July 2-3: Cornwall

If this post today makes little sense, it is because I am exhausted, having left at 5:45 from Bolenna, as the clouds were scudding through the sky.  The taxi driver was on time, and we got to Truro in about 20 minutes.  However, no one was there and the place was locked tighter than a drum.  One elderly lady was sitting at the last bay for buses, and I inquired if she was waiting for the 504 to Heathrow.  She was, and in about another five minutes the National Express bus arrived on the scene.  It wasn’t a bad drive at all, but at Heathrow we disembarked at Terminal 2.  Finding out how to get to Terminal 5 was a major undertaking, but I did, befriending two young men and their mother, who are flying out tomorrow for Cyprus and are staying at the Sofitel as well.  It takes about 5 minutes to walk to the Departures Lounge from the hotel, so I did well in that department.  My room has every mod com and even the choice between a shower and a bath, but it doesn’t have the ambience of your rooms and common area, Karen!  “Soulless” I would call it after the close camaraderie we experienced together at Bolenna.  Somehow I cannot see us bursting into song at this place—it is entirely too stuffy for that kind of activity.  As all of you might guess, I miss you very much and treasure all the good times we had together.  I would travel with any and all of you anytime you care to do so—and I mean that!

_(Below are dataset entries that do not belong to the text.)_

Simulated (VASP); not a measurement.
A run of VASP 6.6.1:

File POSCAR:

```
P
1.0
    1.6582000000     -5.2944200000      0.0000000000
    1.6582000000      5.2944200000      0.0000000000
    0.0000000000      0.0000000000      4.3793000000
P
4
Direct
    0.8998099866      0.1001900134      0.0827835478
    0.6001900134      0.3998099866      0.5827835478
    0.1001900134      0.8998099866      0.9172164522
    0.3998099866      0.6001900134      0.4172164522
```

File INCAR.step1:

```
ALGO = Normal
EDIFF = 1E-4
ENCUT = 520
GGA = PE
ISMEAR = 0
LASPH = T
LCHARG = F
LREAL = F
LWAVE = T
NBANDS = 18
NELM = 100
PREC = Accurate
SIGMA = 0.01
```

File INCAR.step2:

Sorry I was not able to write yesterday’s blog, but after packing, a lovely dinner with newfound friends, and singing with Karen, I had no strength left—especially since I was slated to wake up at 4:30 a.m.—an ungodly hour not fit for man or beast.  However, I offer you my version of things now.  I will only mention three, as two of the outings during the day have already been discussed in other blogs.  

St. Agnes, Gwennap Head and Porthgwarra were new to me.  First Gwennap Head and Porthgwarra. The latter is the Nampara Cove of the series.  Located there are the tunnel where Ross kept his boat and the place where Demelza first watched Ross swim, as well as the place where the pilchard harvest was taken.  From there it is a short walk to the rocky outcrop of Gwennap Head, showcasing where countless scenes were shot and from where one can see Land’s End and incredible views.  The area of Gwennap Head is designated as part of the Cornwall Area of Outstanding Natural Beauty.  

Then off to St. Agnes Head, where Ross and Demelza said their last goodbyes to their daughter Julia, and where so many of the dramatic moments of the series happened.  It is now one of the most famous clifftops in the world.  St. Agnes Head is in a designated Area of Outstanding Natural Beaity also.  It still has iconic mine buildings, reminders of the past when the mines Wheal Charlotte, Wheal Coates and Trevellas were still in production.  

From here we returned to Perranporth via St. Agnes village, and this time I got some decent pictures of Stippy Stappy Lane—built to be ships’ captains’ houses.  The village of St. Agnes is considered by some to be the very essence of rural Cornwall.  It was named after St. Agnes, the patron saint of virgins who died in 304.  She refused to marry and was martyred during the rule of Roman emperor Diocletian.